The overwhelming impression one gets of the Great War is of immense sadness, spreading like a blight across Europe, and not lifting until well after the Second World War. Perhaps the story of the arrival of the Unknown Warrior is a good illustration of the feelings of the people.
On the stroke of midnight on 7 November, 1920, Brigadier General L.J. Wyatt, General Officer Commanding British Troops in France and Flanders, entered a hut near the village of St Pol, near Ypres in northern France. In front of him were the remains of four bodies, all of them lying under Union flags.
Earlier that afternoon, the bodies had been disinterred from unmarked graves in each of the main battlefields, the Aisne, the Somme, Arras and Ypres. Four blank crosses had been chosen from the forest of crosses that now covered the shell-pocked French landscape.
As well as coming from unmarked graves, the bodies all had to belong to soldiers who had died in the early years of the War. The orders given to the exhumation parties were very clear on this point. The bodies had to be as old as possible in order to ensure they were sufficiently decomposed to be unidentifiable.
Wrapped in old sacks, the four dead soldiers had been brought to St Pol, where they were received by a British clergyman and two undertakers who had travelled to France for the occasion. There, the remains were examined to make sure they bore no identifying marks, then placed inside the hut for the remainder of the day.
In some reports of what happened next, Brig Wyatt was described as being blindfolded. There were also reputed to have been six bodies rather than four. However, the brigadier makes no reference to being blindfolded in his account of what happened, and insisted that he saw only the remains of four bodies when he stepped into the hut as midnight struck.
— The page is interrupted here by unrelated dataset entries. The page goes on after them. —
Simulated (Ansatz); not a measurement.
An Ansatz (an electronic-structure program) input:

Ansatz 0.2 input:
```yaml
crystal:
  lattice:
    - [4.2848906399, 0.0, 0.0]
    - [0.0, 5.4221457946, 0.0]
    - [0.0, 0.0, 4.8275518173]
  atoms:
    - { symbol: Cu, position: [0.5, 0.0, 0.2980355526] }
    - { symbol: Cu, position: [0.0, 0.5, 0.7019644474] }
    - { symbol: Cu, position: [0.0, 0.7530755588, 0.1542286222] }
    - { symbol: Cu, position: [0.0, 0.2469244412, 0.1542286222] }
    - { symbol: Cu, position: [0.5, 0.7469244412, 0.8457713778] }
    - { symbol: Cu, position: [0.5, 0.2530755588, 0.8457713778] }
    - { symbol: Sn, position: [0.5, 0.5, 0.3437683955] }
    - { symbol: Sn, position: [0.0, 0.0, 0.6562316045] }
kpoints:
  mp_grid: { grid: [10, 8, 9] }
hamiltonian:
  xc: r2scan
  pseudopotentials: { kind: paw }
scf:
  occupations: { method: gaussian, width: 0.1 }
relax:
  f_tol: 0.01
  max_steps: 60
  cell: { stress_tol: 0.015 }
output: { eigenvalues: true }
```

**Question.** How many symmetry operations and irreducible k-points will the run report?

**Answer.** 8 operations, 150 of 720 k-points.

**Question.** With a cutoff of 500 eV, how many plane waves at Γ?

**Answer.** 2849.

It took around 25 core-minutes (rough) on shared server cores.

There, the brigadier lifted up his lantern to take in the scene. Then he simply reached out and touched one of the Union flags. That was it; he had made his choice. He had picked a body to go inside the Tomb of the Unknown Warrior.
. . .
After Wyatt had made his choice, the body was placed inside the coffin and sealed with two wrought-iron straps topped with a seal. Inscribed on the seal were the words: 'A British Warrior Who Fell in the Great War 1914-1918. For King and Country.' A sword was also attached to the seal. This was a gift from the King and came from his private collection. By now, George's attitude had undergone a further change. Far from being lukewarm about the idea, he had become completely absorbed in it.
On the morning of 10 November, the coffin was taken to Boulogne. With it were six barrels of earth from the fields of Flanders. In Boulogne, the mile-long cortège passed through the streets of the town to the strains of a military band playing Chopin's Funeral March. Children had been given the day off school and they joined the townspeople lining the streets.
On the dockside, Marshal Foch of France gave a speech praising the fortitude and bravery of British soldiers. He also offered to accompany the coffin onto British soil. However, this offer was rejected as being inappropriate.
Along with the six barrels of earth and four wreaths so large that it took four soldiers to lift each of them, the coffin was carried aboard the Royal Naval destroyer HMS Verdun.
In the middle of the Channel, the Verdun was met by another six destroyers. As she approached, the destroyers lowered their Union Jacks and ensigns to half-mast, an honour usually reserved for the King. Then the seven ships headed for Dover.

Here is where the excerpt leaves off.